ONE of Scotland’s best known artists and playwrights has revealed a dreamlike new collection of paintings and his whole-hearted backing for his home town to become UK City of Culture in 2021.

John Byrne, writer of The Slab Boys and Tutti Frutti, who has a new collection of paintings on show at the Fine Art Society in Edinburgh, said he is fully behind the town’s cultural bid.

The artist, 76, opened the show, which runs at the gallery until December 23, also offered his take on the recent Brexit vote and US election.

Byrne, who grew up in Ferguslie Park area of the town, said he fully backs Paisley’s bid.

He said: “Paisley is a remarkable place. I hope to be involved and I support the bid. I support it wholeheartedly. I thank Ferguslie Park every day of my life for providing me all the information I ever needed about life, it was the best place I have ever been.
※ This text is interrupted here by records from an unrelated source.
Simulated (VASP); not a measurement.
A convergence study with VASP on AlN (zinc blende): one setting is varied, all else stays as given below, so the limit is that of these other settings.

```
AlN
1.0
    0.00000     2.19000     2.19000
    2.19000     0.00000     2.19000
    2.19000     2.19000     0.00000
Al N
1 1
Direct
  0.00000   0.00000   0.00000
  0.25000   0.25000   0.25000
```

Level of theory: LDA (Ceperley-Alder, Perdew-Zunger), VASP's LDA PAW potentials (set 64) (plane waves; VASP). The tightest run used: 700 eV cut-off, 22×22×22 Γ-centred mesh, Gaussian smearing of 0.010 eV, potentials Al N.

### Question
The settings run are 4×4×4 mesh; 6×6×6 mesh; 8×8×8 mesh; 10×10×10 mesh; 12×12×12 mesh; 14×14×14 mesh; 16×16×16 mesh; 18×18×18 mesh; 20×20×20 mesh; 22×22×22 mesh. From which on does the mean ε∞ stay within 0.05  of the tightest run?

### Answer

“It was happy circumstance we ended up there [as a family], the language, the life, everything. I couldn’t have got a better education.”

Byrne’s new paintings feature haunted and tumultuous dramatic scenes, notably with moonlit and crepuscular settings.

However, he said paintings such as Twixt The Devil and The Deep Blue Sea, which depicts the Devil aflame in a dark scene, were not inspired by the turbulent news of 2016.

“I could not care less about politics. Politics is a guise adopted by crooks, criminals, bum-bags – but they are not all like that,”

he said.

“I am vaguely interested in Brexit and Donald Trump. The Brexit thing came as a surprise, but Donald Trump less so, because it was him, it was inevitable in a way, because it is a great story, it is like a Hollywood movie, a comedy.

“You couldn’t make it up, as they say. It’s not a bad thing: he is part idiot and part genius, Donald Trump. I don’t mean he is admirable, but he is not an evil murderer, he is not evil.”

Byrne said Mr Trump was the kind of person the “upper middle class despise”, and while using a profane term to describe part of his character, noted “he has a side of him which is with the workers.”

He added: “He does not set himself up as a plaster Saint, but he might get something done. He is President-elect, and he has never been in politics in his life. It’s like a movie.

“The land that deserves it is the land that makes great movies. And that has happened in real life.”

Byrne is showing 15 new works at The Fine Art Society and several have already been sold from the collection, which is entitled Moonshine. They have been priced between £8,000 and £38,000.

He has completed a new play, called Tennis Elbow, which he describes as “the distaff side of Writer’s Cramp”, an older work by Byrne first staged in 1977 at the Edinburgh Festival Fringe.